As the Marriage Editor at The Good Men Project, I’m looking for someone to blog for me weekly on the subject of Masculinity and Marriage. There’s no pay, but you’d reach a huge audience, and if you’re witty enough you’d become an internet sensation. If you feel like this is something you’re interested in, I’d love to hear from you.

I’m looking for two people.

1.) Ideally, I’d like the first writer to be a man currently in a healthy marriage. You’d have an interesting, witty or ironic (even absurd) way of looking at the day-to-day affairs of a married man. When do you get horny (and what is the result)? When do you get exhausted? How do you deal with the demands life throws at you? Why do you stay in love with the same woman? What happens when you and your male friends, married or not, spend time without women? What happens when you spend time with your wife’s friends? When do you find time for yourself? Etcetera.

Plenty of men are in healthy marriages, and loads of men make great husbands. That narrative, however, gets crushed because it’s “not interesting”. Of course, it’s a fascinating narrative, and it needs to be shared.

2.) Ideally, I’d like for the second writer to be a marriage counselor. I’m interested in what men come to complain about to a counselor and how their concerns can be resolved, if at all. From what I’m able to tell, men, even those in healthy marriages, feel isolated and quieted. How can a counselor deal with this? This would not be an advice column, not necessarily. I envision these posts more as meditations on difficulties, needs, conflicts and resolutions.

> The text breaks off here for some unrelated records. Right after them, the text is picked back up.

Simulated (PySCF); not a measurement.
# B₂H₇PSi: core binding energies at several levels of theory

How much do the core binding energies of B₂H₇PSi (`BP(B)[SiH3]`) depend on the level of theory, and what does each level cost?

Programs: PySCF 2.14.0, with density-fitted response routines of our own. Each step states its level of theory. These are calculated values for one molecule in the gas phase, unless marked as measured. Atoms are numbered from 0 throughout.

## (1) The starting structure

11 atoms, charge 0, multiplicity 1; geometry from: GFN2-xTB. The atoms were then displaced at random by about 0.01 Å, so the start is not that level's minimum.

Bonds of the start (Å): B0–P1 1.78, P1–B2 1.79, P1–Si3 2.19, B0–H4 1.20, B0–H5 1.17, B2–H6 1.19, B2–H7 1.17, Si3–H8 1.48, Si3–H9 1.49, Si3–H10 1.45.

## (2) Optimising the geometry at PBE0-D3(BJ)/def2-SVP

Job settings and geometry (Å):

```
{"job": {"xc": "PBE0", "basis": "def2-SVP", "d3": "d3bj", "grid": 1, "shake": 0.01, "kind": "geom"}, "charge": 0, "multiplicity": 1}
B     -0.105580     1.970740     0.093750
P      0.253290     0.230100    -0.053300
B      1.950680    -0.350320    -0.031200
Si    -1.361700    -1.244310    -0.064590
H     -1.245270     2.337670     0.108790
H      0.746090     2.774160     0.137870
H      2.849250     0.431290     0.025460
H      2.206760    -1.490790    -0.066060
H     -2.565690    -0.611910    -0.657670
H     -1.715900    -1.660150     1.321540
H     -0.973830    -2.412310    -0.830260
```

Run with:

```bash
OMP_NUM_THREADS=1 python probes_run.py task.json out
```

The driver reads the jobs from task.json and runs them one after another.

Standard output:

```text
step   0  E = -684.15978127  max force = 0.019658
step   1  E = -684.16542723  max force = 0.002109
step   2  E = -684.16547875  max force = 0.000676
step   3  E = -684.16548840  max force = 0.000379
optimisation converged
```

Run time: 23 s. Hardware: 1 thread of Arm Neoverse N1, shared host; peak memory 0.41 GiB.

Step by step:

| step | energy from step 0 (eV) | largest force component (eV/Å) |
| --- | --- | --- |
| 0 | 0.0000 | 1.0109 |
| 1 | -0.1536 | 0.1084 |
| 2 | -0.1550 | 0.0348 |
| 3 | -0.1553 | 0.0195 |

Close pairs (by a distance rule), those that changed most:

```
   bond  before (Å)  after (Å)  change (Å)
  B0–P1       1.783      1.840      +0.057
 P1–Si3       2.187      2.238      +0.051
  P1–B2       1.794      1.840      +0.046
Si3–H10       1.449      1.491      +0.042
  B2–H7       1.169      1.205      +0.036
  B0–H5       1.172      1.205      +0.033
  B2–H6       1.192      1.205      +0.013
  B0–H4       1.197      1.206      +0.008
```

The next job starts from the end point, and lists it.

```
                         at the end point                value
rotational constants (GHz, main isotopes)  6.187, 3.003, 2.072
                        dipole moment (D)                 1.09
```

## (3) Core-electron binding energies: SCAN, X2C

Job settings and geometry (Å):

3.) I’m also very interested in a divorce attorney who might blog on the conflicts men face when getting divorced, how the law affects men and how anything might be changing. Stories from a legal point of view about both amicable and shitstorm divorces would be most welcome.

What am I not looking for?

Anyone with an absolute position. Anyone with an axe to grind. Anyone with a victim mentality. (Or similar types of complexes.)